In the real estate investment trust world, the motto right now is "Build, baby, build"-not skyscrapers. Not malls. Not green bungalows on Park Place.

No, right now REITs have to build capital. And fast.

Empty skyscrapers dotting the landscape have always offered the most piquant symbol of economic collapse. After it was finally finished in the early 1930s, the Empire State Building became a half-empty sentinel standing over Manhattan, a reminder of the hubris of the long-gone economic boom of the 1920s (a project redeemed at first only by its observation deck tours and its featured role in King Kong). Later, there was the "Intel Shell," a half-finished Intel building in Austin, Texas. When the tech bubble burst, the company halted production in 2001, but the five-story building continued to blight the city skyline until early 2007, its rebar tentacles waving in the air, until it was finally dynamited while crowds cheered on.

It wasn't supposed to happen this time. Putting aside for a moment the overheated housing market, the bull years of the mid-2000s were not so much characterized by the rampant overbuilding of new malls, hotels, office parks and skyscrapers, say portfolio managers. Because supply was in check, some believe REITs should have been in a better position to weather a downturn.

But then came 2008. Not only were REITs slaughtered like everything else, but they dipped even farther and faster than the S&P by some measures. The SPDR Dow Jones Wilshire REIT ETF fell 42% for the year. Those declines quickly wiped out much of the breathtaking 328% returns the sector experienced from Jan. 1, 2000, to the end of 2006. From that peak in February of 2007, the index had lost 60% of its value by the end of 2008.

As it turns out, the cheap debt that has undone other sectors of the economy has stained the hands of REIT owners as well, and the sector is awash in leverage these companies are now struggling to cover at the same time the economy sours and rents plummet.

A case in point is the stunning crash of General Growth Properties, one of the largest mall owners in the country with more than 200 shopping centers. The company declared bankruptcy in April after its stock price dived by a vertiginous 97% in 2008. The reason for its Chapter 11 filing was not that it lacked cash flows, say portfolio managers, but that it had so laden itself with debt it could no longer refinance it all.
Southern California office space owner Maguire Properties is another company facing enormous debt maturities in 2009, enough that Morningstar has given both it and GGP zero fair-value estimates.

"General Growth is basically one of the worst, if not the worst, in this space," says Morningstar equity analyst Joel Bloomer. "Their issue was
being overleveraged and having a lot of debt come due at the worst possible time. Maguire is very similar to General Growth. They just way over-levered kind of at the peak of the bubble, and they paid too high of a price with a huge amount of debt for properties they acquired."

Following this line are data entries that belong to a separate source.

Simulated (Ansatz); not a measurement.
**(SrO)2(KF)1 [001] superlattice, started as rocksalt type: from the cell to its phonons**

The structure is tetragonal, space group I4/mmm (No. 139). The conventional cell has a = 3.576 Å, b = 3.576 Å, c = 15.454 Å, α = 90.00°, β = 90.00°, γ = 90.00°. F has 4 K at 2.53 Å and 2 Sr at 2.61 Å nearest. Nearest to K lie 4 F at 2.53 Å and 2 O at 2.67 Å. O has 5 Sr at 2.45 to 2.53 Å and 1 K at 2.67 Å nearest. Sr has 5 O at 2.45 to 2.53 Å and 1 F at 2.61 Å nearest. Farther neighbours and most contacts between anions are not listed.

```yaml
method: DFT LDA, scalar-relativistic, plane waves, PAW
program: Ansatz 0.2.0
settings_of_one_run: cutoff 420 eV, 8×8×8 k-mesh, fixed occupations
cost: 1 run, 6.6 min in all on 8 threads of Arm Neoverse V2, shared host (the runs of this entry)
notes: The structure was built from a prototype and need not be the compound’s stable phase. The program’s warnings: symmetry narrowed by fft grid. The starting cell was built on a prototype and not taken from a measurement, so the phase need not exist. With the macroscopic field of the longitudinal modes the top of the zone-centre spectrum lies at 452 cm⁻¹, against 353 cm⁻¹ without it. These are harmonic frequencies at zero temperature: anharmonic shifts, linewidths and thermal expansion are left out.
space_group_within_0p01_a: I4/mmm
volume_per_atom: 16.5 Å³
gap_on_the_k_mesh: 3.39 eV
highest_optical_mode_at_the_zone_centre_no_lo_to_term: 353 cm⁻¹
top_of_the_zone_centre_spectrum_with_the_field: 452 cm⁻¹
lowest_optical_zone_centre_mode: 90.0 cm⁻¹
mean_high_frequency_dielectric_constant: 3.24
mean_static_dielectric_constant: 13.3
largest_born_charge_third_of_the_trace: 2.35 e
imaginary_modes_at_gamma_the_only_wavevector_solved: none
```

Other REITs, using the lubrication of easy lending terms to pursue growth, are now going to have to spend time bulldozing the bad stuff off their books-at a time when banks have frozen lending and are not as liable to refinance.  

Meanwhile, the bad economy has crimped need for retail space, hotel space, and office space, making for scarcer occupants, pruned rental income and diminishing real estate value. Thus REITs have been whipsawed, finding themselves having to go out and find more loans when the value of their collateral has fallen. The regular method of rebuilding capital-dumping property-is hard to do when everyone's got buildings on the block.